Prolonged drought, severe sea-level rise, dramatic flooding, raging wildfires. Climate change is having tangible impacts in regions across the country. Here’s what the models are telling us.

From sea-level rise on the coastlines to drought and wildfire inland to warmer, wetter weather in the middle of the country, it is clear that the climate is changing, and that the trends will likely continue. In fact, the global climate continues to change rapidly, outpacing the natural variations in climate that have occurred throughout Earth’s history, according to an expert interviewed for this story.

Climate change is a global phenomenon, but it impacts different regions of the U.S. differently. But if you’re on the coastline — any coastline — you can expect to experience sea-level rise as the West Coast does. The West Coast also is getting warmer and dryer and is experiencing more drought and wildfire, while the Midwest is getting wetter.

The models that project future climates are mathematical representations of interactions between the atmosphere, oceans, land surface, ice and the sun, and they are built to estimate trends but not events. For example, a model cannot predict what the weather will be like in March 2050, but it can forecast a rise in sea level or land temperature at that time.

There are many different indicators or observations that can be used to track how a climate is changing, including temperature and precipitation, Arctic sea ice, snow cover, alpine glaciers, drought, wildfires, lake levels and heavy precipitation. Some of these indicators can be traced back to the late 1800s with continual data. Satellite data goes back to the 1970s.

Models that predict future warming are tested by a process called hindcasting, according to Howard Diamond, United States Climate Science Program manager for the National Oceanic and Atmospheric Administration, via email.

Testing the models involves using the data from the past and mapping past climate change. “If they get the past right, there is no reason to think their predictions would be wrong,” Diamond wrote.
The volume of data is way too high for a human to manually process.
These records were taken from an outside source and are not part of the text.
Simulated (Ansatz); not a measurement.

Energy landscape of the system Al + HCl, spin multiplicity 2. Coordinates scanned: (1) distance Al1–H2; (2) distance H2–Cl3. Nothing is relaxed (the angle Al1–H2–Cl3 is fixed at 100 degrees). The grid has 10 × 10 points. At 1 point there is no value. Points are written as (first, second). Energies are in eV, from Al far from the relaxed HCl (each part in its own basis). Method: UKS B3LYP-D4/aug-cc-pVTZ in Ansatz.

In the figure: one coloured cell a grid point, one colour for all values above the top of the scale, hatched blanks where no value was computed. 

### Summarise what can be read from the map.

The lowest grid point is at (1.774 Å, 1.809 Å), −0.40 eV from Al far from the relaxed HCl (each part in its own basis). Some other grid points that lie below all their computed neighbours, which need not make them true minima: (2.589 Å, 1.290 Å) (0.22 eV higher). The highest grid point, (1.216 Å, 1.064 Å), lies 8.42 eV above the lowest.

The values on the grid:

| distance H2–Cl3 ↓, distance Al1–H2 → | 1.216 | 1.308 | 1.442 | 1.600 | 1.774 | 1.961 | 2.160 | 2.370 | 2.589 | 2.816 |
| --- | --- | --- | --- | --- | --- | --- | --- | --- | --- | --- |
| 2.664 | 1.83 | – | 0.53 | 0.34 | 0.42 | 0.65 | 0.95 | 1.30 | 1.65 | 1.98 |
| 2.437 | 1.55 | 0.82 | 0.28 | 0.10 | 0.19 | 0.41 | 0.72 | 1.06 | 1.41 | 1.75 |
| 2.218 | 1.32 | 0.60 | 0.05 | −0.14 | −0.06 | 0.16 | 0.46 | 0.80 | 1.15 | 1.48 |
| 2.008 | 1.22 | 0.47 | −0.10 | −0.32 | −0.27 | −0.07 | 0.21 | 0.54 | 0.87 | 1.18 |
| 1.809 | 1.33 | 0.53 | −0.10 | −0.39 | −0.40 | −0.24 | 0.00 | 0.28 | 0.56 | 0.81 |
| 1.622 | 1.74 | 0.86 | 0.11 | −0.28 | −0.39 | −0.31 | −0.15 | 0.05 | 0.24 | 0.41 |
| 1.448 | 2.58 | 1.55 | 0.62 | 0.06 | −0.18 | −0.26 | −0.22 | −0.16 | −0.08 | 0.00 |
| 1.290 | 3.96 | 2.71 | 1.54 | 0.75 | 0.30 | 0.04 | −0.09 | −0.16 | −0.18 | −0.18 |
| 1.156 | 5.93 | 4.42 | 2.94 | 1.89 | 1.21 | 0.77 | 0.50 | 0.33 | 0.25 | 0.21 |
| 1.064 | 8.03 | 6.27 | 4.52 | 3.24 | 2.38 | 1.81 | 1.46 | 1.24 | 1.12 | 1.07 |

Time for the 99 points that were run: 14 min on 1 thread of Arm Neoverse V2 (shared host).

About a decade ago, scientists with the U.S. Geological Survey (USGS) built the Coastal Storm Modeling System (CoSMoS) to look at sea-level rise, flooding and erosion hazards along the California coast. Its use today provides data on future sea-level rise in the U.S.

“It’s meant to capture what the future climate will look like in terms of its influence on sea-level rise and storm patterns,” said Patrick Barnard, research geologist with the USGS. “It’s a physics-based model here, we’re explicitly modeling waves, the tides, the storm surge and how it all propagates and sort of combines to drive coastal flooding in that sensitive zone where all these communities are across the country.”

The practice of storm modeling, Barnard explained, has come a long way, but the way it’s communicated is far behind. The ArcGIS story maps give communities across the country the story on what’s happening with weather and the projections for the future.

AI and machine learning is beginning to come into vogue as a way to automate the processing of satellite imagery, since the quantity of data is much too great for manual analysis. “The volume of data is way too high for a human to manually process,” he said. “We’ve been using it [AI and machine learning] for satellite imagery to derive topographic features to identify where the coast is, for example, but it’s pretty early days on that.”

Barnard added that scientists are trying to enlist augmented reality and virtual reality applications to better communicate the science. “That’s another way things are headed. Figuring out innovative ways to communicate because clearly scientists haven’t been doing the best job,” he said. “We’re still arguing about where the trend is with the public and that discussion should have ended 30 years ago.”

But many communities don’t need further convincing that the climate is changing and that mitigation measures need to follow.
satellite image of the Puget Sound area
The Coastal Storm Modeling System project (CoSMoS) uses satellite imagery, like this of the Puget Sound study area, as a foundation for its climate change projections. CoSMoS is a program of the U.S. Geological Survey.


“Regardless of what people believe is directly causing it, at the end of the day, it’s occurring. It’s happening right now,” said Jonathan Lord, emergency management director for Flagler County in Florida. “Sea-level rise is going up and for us that means increased coastal flooding events, whether it’s a hurricane or our winter nor’easter events or even high tides.”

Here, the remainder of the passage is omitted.